Professor of Hip-Hop opens Civic Discourse Week
As a high school student, A.D. Carson '04 aspired to become a professional rapper. Years later, the Millikin University graduate has made a name for himself as not only a performing artist, but an educator serving as an assistant professor of Hip-Hop and the Global South at the University of Virginia.
Carson grew up in Decatur, Ill., and attended Decatur Public Schools. After graduating from Millikin in 2004, he earned a Ph.D. in Rhetorics, Communication, and Information Design at Clemson University engaging in work that focuses on race, literature, history and rhetorical performances.
On April 9, Carson returned to Decatur and his alma mater to host a presentation for Civic Discourse Week, an opportunity for Millikin and the Decatur community to have authentic conversations about our duties as citizens in relation to America with focus on engaging and empowering local youth.
Before his presentation at Millikin University, Carson spoke to students at Dennis Lab Elementary School where he talked about what inspired him to write music.
"I loved hearing poetry set to music and it made me want to become a rapper more than a poet," said Carson. "I began writing songs in notebooks and soon was ready to record."
Carson gained national attention when he completed a 34 track rap album titled "Owning My Masters: The Rhetorics of Rhymes & Revolutions," which served as his doctoral dissertation. The dissertation was recognized by the Clemson Graduate Student Government as the 2017 Outstanding Dissertation.
Carson was also a 2016 recipient of the Martin Luther King, Jr. Award for Excellence in Service at Clemson where he worked with students, staff, faculty and community members to raise awareness of historic, entrenched racism at the university through his See the Stripes campaign.
In a recent interview with the Herald & Review, Carson talked about his position at the University of Virginia. "I know that it's the first time in title at the University of Virginia," Carson said. "There have been other professors who taught hip-hop, some very pioneering hip-hop studies. Research was done there by Kyra Gaunt, she's one of the foundational figures in the field of hip-hop."
During his presentation at Millikin that same evening, Carson held a cross-disciplinary discussion linking literature, history and music to social justice issues and living in America today.
"I think that it really does enact some of these ideas that we might have on what it means to listen, respect voices that might sound differently than the ways that we understand being employed in academic spaces," said Carson.

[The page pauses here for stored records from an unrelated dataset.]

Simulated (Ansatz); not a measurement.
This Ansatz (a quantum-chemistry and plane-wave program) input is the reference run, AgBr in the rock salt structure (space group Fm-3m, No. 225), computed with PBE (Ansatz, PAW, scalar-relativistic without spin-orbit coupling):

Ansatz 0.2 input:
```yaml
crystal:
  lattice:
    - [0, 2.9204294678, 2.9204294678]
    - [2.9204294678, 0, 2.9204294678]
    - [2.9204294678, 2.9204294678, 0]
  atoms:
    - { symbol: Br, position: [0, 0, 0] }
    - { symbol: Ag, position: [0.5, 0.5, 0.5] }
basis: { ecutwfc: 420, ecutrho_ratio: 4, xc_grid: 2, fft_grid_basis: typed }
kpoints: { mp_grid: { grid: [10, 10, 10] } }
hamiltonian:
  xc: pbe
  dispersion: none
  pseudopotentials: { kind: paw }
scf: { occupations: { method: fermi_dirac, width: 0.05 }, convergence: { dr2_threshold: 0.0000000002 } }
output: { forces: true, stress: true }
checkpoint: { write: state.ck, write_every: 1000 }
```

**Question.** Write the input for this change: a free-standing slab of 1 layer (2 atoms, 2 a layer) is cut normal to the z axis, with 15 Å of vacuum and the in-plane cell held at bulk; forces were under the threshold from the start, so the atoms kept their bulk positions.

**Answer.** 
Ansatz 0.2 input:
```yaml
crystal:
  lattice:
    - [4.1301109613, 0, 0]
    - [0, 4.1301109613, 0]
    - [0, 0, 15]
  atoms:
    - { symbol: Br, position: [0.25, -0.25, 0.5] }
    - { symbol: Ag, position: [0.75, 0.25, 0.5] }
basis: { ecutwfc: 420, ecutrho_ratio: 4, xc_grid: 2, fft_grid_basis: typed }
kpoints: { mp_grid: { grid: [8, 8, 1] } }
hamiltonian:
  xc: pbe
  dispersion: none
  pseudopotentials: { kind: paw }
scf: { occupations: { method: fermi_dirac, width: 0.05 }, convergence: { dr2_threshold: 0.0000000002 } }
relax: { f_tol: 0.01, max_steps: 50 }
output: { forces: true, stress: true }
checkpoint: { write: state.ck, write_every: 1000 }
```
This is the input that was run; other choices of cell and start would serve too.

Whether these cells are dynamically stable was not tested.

Carson uses his artistry to raise political awareness, connecting music and literature in his dynamic approach to teaching. He has been called on as a race relations expert in the wake of the Charlottesville rallies.
In addition to Carson's presentation, Civic Discourse Week includes a presentation from young adult author Nic Stone as well as the 10th annual Conversation on Race, an event that celebrates a decade of creating space for ongoing and honest dialog about race in the Decatur community.